Global debt is much higher than it was in 2008.

Investment Guru Warns of Looming Global Market Crash

Investment Guru Warns of Looming Global Market Crash

One of the world’s best known investment gurus sounded an ominous warning Thursday on the next market downturn, suggesting it would be unlike anything he has ever seen.
“It has been 9-10 years since we had the last bear market. That is unusual. Usually it happens every four to eight years, so we are overdue. It is going to come, and when it comes, it is going to be very, very serious. The next bear market will be the worst in my lifetime,” James Rogers, chairman of Rogers Holdings Inc., told Anadolu Agency in a phone interview.
Rogers also said the global debt level is much higher than it was in 2008. “In 2008, we had a big problem because there was too much debt. Since then, debt has skyrocketed everywhere. There is much more debt now.
“Collapses don’t happen in one day. They evolve for 2-3 years. So you don’t see a big crisis in just one day until the very end. When it starts, it will start evolving into a bear market and it will eventually collapse.”
The 75-year-old veteran investor said that almost no one paid attention when Iceland and Ireland had economic problems before the last global financial crisis up until the collapse of Lehman Brothers.
The same could be said of Latvia and its banking crisis. “In Latvia, the banking system collapsed. Most people have never heard of Latvia. It is happening there. Then we see some Chinese companies are getting into trouble. There will be some pension plans in America getting into trouble. Things have started to happen.”

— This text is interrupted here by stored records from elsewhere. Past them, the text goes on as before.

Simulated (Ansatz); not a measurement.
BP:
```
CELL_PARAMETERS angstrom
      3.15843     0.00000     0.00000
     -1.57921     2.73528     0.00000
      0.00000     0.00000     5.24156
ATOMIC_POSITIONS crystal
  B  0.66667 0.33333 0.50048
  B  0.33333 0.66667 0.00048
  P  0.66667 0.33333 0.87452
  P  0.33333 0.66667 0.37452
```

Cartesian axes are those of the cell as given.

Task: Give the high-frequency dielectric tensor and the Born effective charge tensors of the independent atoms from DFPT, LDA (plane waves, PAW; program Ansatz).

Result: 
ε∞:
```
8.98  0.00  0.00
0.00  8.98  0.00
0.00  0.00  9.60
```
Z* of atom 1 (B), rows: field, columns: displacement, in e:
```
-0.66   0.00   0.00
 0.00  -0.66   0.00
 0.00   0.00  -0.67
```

  Risks for Emerging Markets
Rogers also warned emerging economies to get ready for harder financing conditions in case of such a crash. “Emerging economies should get out of debt as much as they can. Certainly they should not rely on capital inflows and have internal financing capability as much as possible,” he said.
Noting that the US dollar has been strengthening against emerging economies’ currencies, he said, “Loose money will continue to help emerging markets, but the strength of the US dollar will hurt some emerging markets”.
“Nearly all emerging markets’ currencies have been weak against the US dollar because the dollar is strong. When the dollar is strong, it makes your currency look like it is weak. For Turkish currency, in my view, it’s more geopolitical than anything else. It’s the neighborhood that you live in. It’s not you that is causing problems, it’s your neighborhood.”